Origin : Dominican Republic
Format : Toro
Size : 6 x 54
Wrapper : Brazilian
Filler : Colombian/Nicaraguan
Binder : Honduran
Price : ~$9.00
Many thanks to Tony from Casas Fumando for providing great pictures for this review!
Early on this year I strongly pursued a lot of new brands, particularly smaller or “boutique” brands, to try out and to see if there were any hidden gems in the mix of a sea of tobacco products. Through word of mouth and some generous brothers of the leaf I was able to acquire a few of the 262 Paradigm Toros. The 262 brand is quite unique with a more modern style of approach to advertising being highly social media friendly, with word of mouth as key to getting this product in the mouths of cigar smokers. Its motto is “Smoke the revolution.” The revolution is a double edged sword with references to historic tobacco revolutions of the past on one edge and brandishing a big middle finger for those who try to impede on cigar smokers rights on the other edge. Now, I wanted to know if this cigar could stand up to the stature of this cigars marketing monster. So here we go, …
The Paradigm is wrapped with a mahogany colored, non oily wrapper. The wrapper is very toothy with little bumps visible all over its surface. The wrapper is pretty thick as well, leathery, with minimal veins along its surface. Aroma of the wrapper is of rich saddle leather. I really dig the band on the foot of the cigar.

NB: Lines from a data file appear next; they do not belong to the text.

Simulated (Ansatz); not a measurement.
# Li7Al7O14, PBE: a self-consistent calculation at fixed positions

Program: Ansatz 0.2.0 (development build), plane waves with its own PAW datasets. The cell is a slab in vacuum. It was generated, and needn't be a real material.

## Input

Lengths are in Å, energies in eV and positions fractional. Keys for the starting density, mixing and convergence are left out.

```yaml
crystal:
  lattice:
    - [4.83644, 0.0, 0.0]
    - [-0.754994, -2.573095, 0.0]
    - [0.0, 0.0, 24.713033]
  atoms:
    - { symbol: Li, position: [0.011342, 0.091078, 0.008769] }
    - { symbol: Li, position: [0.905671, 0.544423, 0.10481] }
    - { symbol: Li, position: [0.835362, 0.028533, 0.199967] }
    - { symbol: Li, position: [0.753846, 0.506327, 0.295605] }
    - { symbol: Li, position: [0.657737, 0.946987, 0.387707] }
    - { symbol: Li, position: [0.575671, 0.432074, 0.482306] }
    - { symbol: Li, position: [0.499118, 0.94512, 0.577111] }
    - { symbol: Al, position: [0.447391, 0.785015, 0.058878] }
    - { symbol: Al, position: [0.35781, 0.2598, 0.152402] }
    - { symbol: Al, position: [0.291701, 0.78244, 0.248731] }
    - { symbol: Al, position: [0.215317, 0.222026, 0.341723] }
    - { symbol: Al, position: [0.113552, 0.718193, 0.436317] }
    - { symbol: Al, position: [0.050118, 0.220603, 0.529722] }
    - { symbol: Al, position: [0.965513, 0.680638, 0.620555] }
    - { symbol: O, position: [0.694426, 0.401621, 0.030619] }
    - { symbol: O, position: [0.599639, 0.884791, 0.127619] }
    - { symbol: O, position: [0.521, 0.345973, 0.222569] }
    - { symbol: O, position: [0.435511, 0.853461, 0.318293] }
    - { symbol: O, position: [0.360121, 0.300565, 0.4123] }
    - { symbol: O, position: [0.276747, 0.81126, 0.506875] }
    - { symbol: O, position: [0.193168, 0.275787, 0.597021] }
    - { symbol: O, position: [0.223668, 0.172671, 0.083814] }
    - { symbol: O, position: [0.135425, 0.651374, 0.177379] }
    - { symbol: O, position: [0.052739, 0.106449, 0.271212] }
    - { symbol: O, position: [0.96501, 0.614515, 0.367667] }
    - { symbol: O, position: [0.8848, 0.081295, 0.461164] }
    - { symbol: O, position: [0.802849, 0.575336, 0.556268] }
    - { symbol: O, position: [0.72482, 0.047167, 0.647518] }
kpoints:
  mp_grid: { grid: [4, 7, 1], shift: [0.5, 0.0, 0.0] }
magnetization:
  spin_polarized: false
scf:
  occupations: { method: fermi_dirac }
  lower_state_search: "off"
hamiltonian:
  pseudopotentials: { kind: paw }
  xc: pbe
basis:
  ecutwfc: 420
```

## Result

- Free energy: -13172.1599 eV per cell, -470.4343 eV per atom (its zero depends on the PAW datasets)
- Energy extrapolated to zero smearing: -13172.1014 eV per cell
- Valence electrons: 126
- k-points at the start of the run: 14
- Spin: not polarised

When checking the cigar out in my hand, one of the cigars smoked had a soft spot halfway down its length. Otherwise, the cigar is generally pretty squishy and loosely packed. This is what I call a thoughtless cigar. You light it, and never have to think about the burn again. One could light this cigar, throw it down on the ground, go about his business/work, and come back to it and start puffing away and the burn and light would never falter or die. Razor sharp burn as well. Produced a soft, dark grey ash.
The Paradigm starts off with char, leather, and bitter coffee flavors. 1.5 inches in and you can add woodsy notes to the mix of espresso bean and dark chocolate. About halfway through, the cigar's flavors mellow and start to disappear a little. The smoke is smooth, plentiful, and thick, with an effortless draw. Past the midway point and I started to get some wet paper flavors, and did not get much evolution of flavor I was seeking. I felt what I got at the beginning of the cigar is pretty much what I got throughout the smoking experience. Not a bad smoke, but far from elite. Medium to full bodied.
I personally have a hard time paying $9.00 for this cigar. I believe it is more likely worth $7 range and competes with the likes of 601, Murcielagos, and Mi Amors. The family blend of cigars from Alec Bradley are $4-$6. The Paradigm isn’t much better than the Family Blend in my opinion. So I just can’t see myself paying almost twice the price to reach a Paradigm. But after all, it is a boutique cigar, …
Overall Rating :
I smoked these samples for the review, and over the last couple of months I smoked several others and came to the same conclusion every time: these just aren’t for me. Many people I know love these cigars, but I just couldn’t see what the hoopla was about. It just seemed to me to be a glorified Family Blend by Alec Bradley. Alec Bradley doesn’t make hardly any cigar that I like, so it didn’t surprise me that these weren’t to my taste as well. But I have to give credit where credit is due and acknowledge the superior burn and construction of these cigars. Don’t get discouraged from trying this cigar yourself, because I know a lot of people will like this cigar, but for me, I will continue on with my search for hidden gems.
Note- I recently smoked the Alec Bradley American Classic Blend (link to Robustojoe's review -Inspector) and loved it.